Debian is in an interesting position. One of the most valuable lessons I learnt from my time owning a business is that in companies, your lawyers and accountants always give you conservative advice. In a company, it is the job of senior management to weigh legal (or whatever) risk against the expected returns in profit or number of customers, etc. In Debian, we have plenty of good legal opinions but we have no profit motive to pull us back the other way. It is, therefore, completely understandable that Debian should drift slowly toward a more conservative approach to legal matters.
Now I'm in FOSS for the freedom part—don't ever think otherwise—but I am concerned that Debian's “profit motive” (the benefit to our users) is being slowly eroded. The constitution says our first priority is the needs of our users and the free software community and I am not convinced that an extreme position on “freeness” is the best way of furthering that community.

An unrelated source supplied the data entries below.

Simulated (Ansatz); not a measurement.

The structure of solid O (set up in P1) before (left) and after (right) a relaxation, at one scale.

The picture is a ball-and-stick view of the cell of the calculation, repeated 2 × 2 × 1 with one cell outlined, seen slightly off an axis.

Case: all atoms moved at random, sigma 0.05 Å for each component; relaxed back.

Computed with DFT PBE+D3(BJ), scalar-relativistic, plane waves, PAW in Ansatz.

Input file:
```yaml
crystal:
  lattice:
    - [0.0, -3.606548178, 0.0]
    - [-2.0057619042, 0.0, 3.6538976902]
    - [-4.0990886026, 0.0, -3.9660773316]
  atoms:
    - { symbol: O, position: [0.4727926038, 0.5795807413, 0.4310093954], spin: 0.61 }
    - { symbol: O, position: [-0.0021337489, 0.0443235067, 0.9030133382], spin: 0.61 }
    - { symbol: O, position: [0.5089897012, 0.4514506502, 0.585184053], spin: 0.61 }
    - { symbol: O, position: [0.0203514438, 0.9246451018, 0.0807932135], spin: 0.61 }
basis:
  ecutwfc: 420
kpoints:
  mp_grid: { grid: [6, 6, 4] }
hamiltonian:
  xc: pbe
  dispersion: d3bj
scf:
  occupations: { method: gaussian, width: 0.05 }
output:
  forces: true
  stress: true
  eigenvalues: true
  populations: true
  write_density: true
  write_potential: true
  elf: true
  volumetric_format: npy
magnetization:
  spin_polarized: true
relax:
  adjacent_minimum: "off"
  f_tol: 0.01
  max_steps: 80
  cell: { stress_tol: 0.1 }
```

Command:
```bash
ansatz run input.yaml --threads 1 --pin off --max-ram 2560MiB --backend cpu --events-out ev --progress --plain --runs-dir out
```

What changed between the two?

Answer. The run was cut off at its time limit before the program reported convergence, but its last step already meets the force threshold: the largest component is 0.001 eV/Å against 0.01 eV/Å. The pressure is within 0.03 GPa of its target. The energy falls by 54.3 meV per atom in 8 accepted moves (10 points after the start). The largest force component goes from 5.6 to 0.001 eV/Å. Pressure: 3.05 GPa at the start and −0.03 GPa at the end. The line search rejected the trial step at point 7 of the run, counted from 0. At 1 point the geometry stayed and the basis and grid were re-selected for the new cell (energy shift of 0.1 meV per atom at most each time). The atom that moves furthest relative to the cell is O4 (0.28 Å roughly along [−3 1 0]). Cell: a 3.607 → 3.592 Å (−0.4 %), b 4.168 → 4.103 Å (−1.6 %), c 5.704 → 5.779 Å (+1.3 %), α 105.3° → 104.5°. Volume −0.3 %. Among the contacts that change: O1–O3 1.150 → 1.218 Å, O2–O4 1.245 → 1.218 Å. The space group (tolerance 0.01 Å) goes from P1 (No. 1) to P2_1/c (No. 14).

A way that I can see to counter this is to have some sort “legal committee”, which is granted the task of determining what should be in main—not simply if something is DFSG-free, but also making a subjective call in “grey area” cases like fonts, particular documentation and firmware. Perhaps they could take their cues from what the various distributions that do have a profit motive have decided is an “acceptable risk”. We can turn “no-profit motive” into a feature by realising that vendors are much less likely to actually launch legal proceedings against Debian or its users, due to the PR damage that would cause. Assuming we respond to any vendors' complaints in good faith, I believe Debian can make a few mistakes here and suffer no ill consequences.
Until this is done, there will always be room for the Ubuntus (ie: Debian with the reasonable bits put back in) and this is a shame. I would rather be associated with a distribution the community can all be proud of, rather than merely a good framework for one.
OK, so SPI has problems. It's not at all clear to me why Debian would manage our assets any better ourselves. If SPI decides it wants to be more than a bank account and legal entity (eg, SPI becoming a political lobby group) then we will have to reevaluate that of course.
Besides which, I live in Australia and any organisation's 501(c)(3) status has no real meaning outside US. An interesting idea that would benefit users is to create non-profit Debian entities in many countries, managed centrally by Debian. SPI could of course remain as the US-specific piece, but I'm not sure I would be comfortable with SPI becoming “Debian International” themselves. Some countries have part of this already in place but a lot more could be done for non-US donors.
I am concerned that Debian's mailing lists are getting in the way of actually getting things done. We could implement list moderation using a number of different techniques. I think it is a discussion we need to have and something we should experiment with.
Often, I have met someone in person and been surprised by the difference in their demeanour and the ease of communication, compared with previous email exchanges. I think the software and bandwidth is now available for Debian to promote VoIP as a useful means of communication. It would be a simple matter to add SIP/IAX/H.323 information to db.debian.org, publish a few HOWTOs and encourage developers to take disagreements and high-turnover discussions “offline”. Putting voices and faces to names would hopefully have some good social effects too.